As we start on a series about paper, I thought we should start with one of the most unpleasant parts of paper management:  bills.   Kind of like when you were a kid and you ate your spinach first, then pork chop and saved the best (the mashed potatoes) for last. 

Since I actually like spinach, we'll start with "beets," aka bills, first.

What to do with the statements?

Every month, I get statements from my city for water and services, utility company, phone/cable/Internet, and so on.  I have coupon books for my HOA and car.  For some bills, I've opted out of paper statements and they send me an email reminder that my statement is online. 

The biggest question people have is what to save.   There are only two items I regularly save:  water bills and utilities.  The reason is we run a home-based business and can deduct a portion of our monthly expenses. 

There have been a few times when we have taken advantage of 12-months no interest payments.  I know Dave Ramsey wouldn't approve, but we've bought a few things this way.  I save those bill stubs until the item is paid off - always before the interest kicks in. 

The reason I don't save anything else is I can access every other statement online.  But I only do this on the computer at my desk which has a secure connection.  I would not do this if I used wi-fi. 

Here is my daily routine with bills:

1)  Open bills.
2)  Recycle junk inserts.
3)  Separate statement from invoice.
4)  Shred statement and anything with your name/acct number on it. (unless it's one I keep)
5)  File statements I keep.
6)  Place invoice and payment envelope in bill center  (keep reading for explanation)

Managing the payments

Here are three suggestions for managing payments:

1)  Auto bill.  Sign up with your creditor to have the payment automatically withdrawn from your account.

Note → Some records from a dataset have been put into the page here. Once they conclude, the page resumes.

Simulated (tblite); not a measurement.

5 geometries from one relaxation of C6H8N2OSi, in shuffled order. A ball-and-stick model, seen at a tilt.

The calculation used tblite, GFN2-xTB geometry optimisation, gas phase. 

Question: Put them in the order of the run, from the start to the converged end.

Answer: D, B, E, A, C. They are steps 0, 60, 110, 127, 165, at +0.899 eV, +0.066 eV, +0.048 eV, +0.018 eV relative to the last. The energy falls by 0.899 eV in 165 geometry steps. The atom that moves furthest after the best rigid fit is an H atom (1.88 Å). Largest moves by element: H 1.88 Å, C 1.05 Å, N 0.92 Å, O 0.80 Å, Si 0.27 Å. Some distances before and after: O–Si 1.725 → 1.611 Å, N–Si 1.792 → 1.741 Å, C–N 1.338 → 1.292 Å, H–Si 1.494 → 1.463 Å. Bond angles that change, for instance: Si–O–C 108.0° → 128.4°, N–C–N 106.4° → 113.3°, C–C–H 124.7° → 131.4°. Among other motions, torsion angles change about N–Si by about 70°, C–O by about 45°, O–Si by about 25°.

2)  Pay online w/ reminders on your calendar.   You can go directly to your creditor's website, or bill-pay through online banking.

My bills and checkbook are together.
3)  Create a bill paying center for your hard copy bills.  Put invoice and envelope in the order the bill is due.  Write the mailing date on the top right corner of the back of the envelope.  Pay accordingly (with reminders on your calendar)

Managing my bills takes up very little space. My bill center is in a bookcase by my desk. 

Managing your bills is easy once you've got a place to put them. 

And as you can see, it can be pretty too.

Hope this helps get control of your bills.  And keep reading for some other paper management ideas in the coming days.

Grace & Peace


***  This post deals with everyday bills.  I'll address other types of financial documents in another post. 


  1. This is exactly what I need today, cause tonight I'm going to tackle the backlog of bills that have piled up!

  2. I'm always afraid to throw away any kind of statement as my husband is also self-employed. I'm glad to know it's OK...I guess I knew that already as you can access the statements online...but it's so hard to let go of my PAPER!